Answering a Cry for Help

A roundtable discussion of emergency phone and communications systems

SS: It is already recognized as highly desirable. In a matter of time, probably a rather short time, it will be considered essential. Integration allows emergency phones to be used in ways not previously considered. A good example is the power of voice over IP (VoIP). Talk-A-Phone currently has equipment that can operate as VoIP systems. By doing this, we can install emergency phones throughout parking decks and lots in numerous locations, and have those units report in to one central security facility that could be monitoring dozens of facilities. The simultaneous labor savings and increasing levels of professionalism that can be provided because of the economies of scale can be very significant. It's a win-win situation. Now that IP cameras are commonly available, other savings can also be seen. These savings will allow even more facilities to be equipped with the equipment and function that owners, operators, and security professionals all know that they need. Without integration, one cannot efficiently manage these resources in a centralized fashion.

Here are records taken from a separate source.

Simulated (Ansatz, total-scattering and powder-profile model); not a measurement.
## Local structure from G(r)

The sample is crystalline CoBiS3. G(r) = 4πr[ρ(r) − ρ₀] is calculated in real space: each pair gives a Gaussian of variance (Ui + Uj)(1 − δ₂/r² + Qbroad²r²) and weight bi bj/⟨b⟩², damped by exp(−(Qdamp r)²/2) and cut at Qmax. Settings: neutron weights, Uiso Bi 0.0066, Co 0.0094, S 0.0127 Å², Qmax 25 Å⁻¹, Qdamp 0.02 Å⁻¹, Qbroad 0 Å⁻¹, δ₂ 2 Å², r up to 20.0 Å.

ST&D: The homeland security initiative has bolstered product development and increased spending in certain security sectors. Has it had this effect in your market?

CG: The homeland security initiative has indeed bolstered development in the security industry. Specifically in our market segment, we believe it has raised the awareness level of the need for active communication support in any type of applications where 24-hour patron activity occurs. EC: Jeron Electronic Systems has seen a marked increase in purchases by military and governmental agencies primarily for homeland security applications. When I mention government, I mean all levels?city, state and federal?have increased purchasing of communication and security systems. Overall outside of government and military we have also seen a marked increase in purchase activity.

SS: In his address to the nation after the September 11th terrorist attack, the President asked every American to become the eyes and ears of a national campaign to protect this nation. If you see someone doing something suspicious, report it at once. If you see a suspicious package left in a public place, notify the appropriate security authorities right away. If you observe unusual activity of virtually any kind, report it.
But how do you report it? With a cell phone? It may or may not work in underground garages or mass transit stations, or the cell network may be busy. In any event, calling 911 connects you to the police, which may not be the most efficient line of communication. They may not know where you are, and quite possibly you're not exactly sure either. You certainly don't want to stay around after reporting the incident, in case the package or abandoned car really is a security problem.
In those locations equipped with emergency phones, it may well be that the most appropriate call is to the security professional designated by the facility's manager and security director to receive such calls. Using the emergency phone, you get to that party quickly, the phone tells the security professional where the call is coming from and allows you to report what you have seen and leave the area. The professionals can then take over, evaluate the situation, and take appropriate action. If the police or fire departments are required, that is a call that can be made by them after due evaluation. Otherwise these civic resources may well be overtaxed, over-utilized and otherwise spread so thin that they will be unavailable to respond where actually required.

ST&D: What types of emergency phone and communications products exist or are in development to transition the market towards wireless and digital communication? What obstacles will it encounter in this transition?

CG: As our market looks at industry trends toward both wireless and digital types of communication, a key challenge will be to provide the dependability, flexibility and robust system currently supported by hard-wired and analog installations. Is your personal cell phone 100 percent reliable every minute of the day, regardless of your location or your power source? The general expectation of the public for our type of products is a key consideration in the design and development of our future products.

SP: The largest issue facing wireless applications is the perceived lower reliability of wireless signals. Since emergency phones also require the connection of consistent, constant power, it is generally not an obstacle to install land-line phones at the same time as power. The main application at this time for wireless is for remote sites, where it would be cost prohibitive to provide power and/or telephone lines. These sites typically use cellular repeaters combined with solar power and batteries. Emergency phones based on digital and VoIP are in development for enterprise and server applications.